Therefore, the production of some models might be stopped and as suggested by a report on BikeWale, Honda CB Unicorn 160 could be one of them. With Hornet 160R, X-Blade, and CB Unicorn 160, Honda has three bikes in the 160cc segment. While CB Unicorn 160 is the cheapest among the lot, its sales have been staggering lately and have not been up to Honda’s liking.
A few years ago Honda Unicorn was one among the famous bikes in the segment but the advent of feature laden bikes led to decline in its popularity. Not to mention that the brand’s own offerings such as CB Hornet and X-Blade led to some cannibalization of Unicorn’s sales. The taste of customers over these years has changed and as the youth gets more focused on looks and features, CB Unicorn sure does feel long in the tooth.
CB Unicorn was supposed to be an offering for such customers who wanted a commuter bike with a bump in power while maintaining a good mileage. The aforementioned report also states that the customer demand on dealerships for Unicorn has gone down drastically. Features and looks seem to be dominating the segment as of now, and CB Unicorn has neither.
As far as the mechanicals of Honda CB Unicorn are concerned, the bike gets a 162.71-cc unit. The output of this single cylinder engine is rated at 14.5 Bhp and 14.61 Nm. Honda offer its Honda Eco Technology with the said bike and the brand claims that this maximizes the mileage while enhancing the engine’s performance. The bike has a 5-speed transmission as standard.
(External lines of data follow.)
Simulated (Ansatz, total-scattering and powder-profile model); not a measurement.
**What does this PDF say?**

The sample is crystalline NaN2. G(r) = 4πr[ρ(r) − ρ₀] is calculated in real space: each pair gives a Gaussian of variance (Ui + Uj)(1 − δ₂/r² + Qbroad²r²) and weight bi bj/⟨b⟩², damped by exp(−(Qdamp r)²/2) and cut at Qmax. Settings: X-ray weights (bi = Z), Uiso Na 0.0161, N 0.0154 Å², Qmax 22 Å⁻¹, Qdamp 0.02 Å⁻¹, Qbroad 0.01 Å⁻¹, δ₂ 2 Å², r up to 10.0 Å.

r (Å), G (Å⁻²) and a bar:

Honda CB Unicorn’s sales too do not have a saving story to tell and in January 2019, the bike could sell only 4 measly units. Contrast this with the sales of 2,666 models of Unicorn sold in January 2018 and Honda’s decision starts making sense. While Honda has made no comment on the matter so far, moving this bike off the model line-up before the BS-VI norms kick in could be a sensible move for Honda. Because as mentioned in the article before, such low sales do not make Unicorn a viable bike to update as per the new emission norms.
The company also has a Unicorn 150 in the market and as compared to the more powerful CB Unicorn 160, this has been bringing in good sales numbers. Perhaps a price tag lower than the elder sibling makes Unicorn 150 a hit among the customers.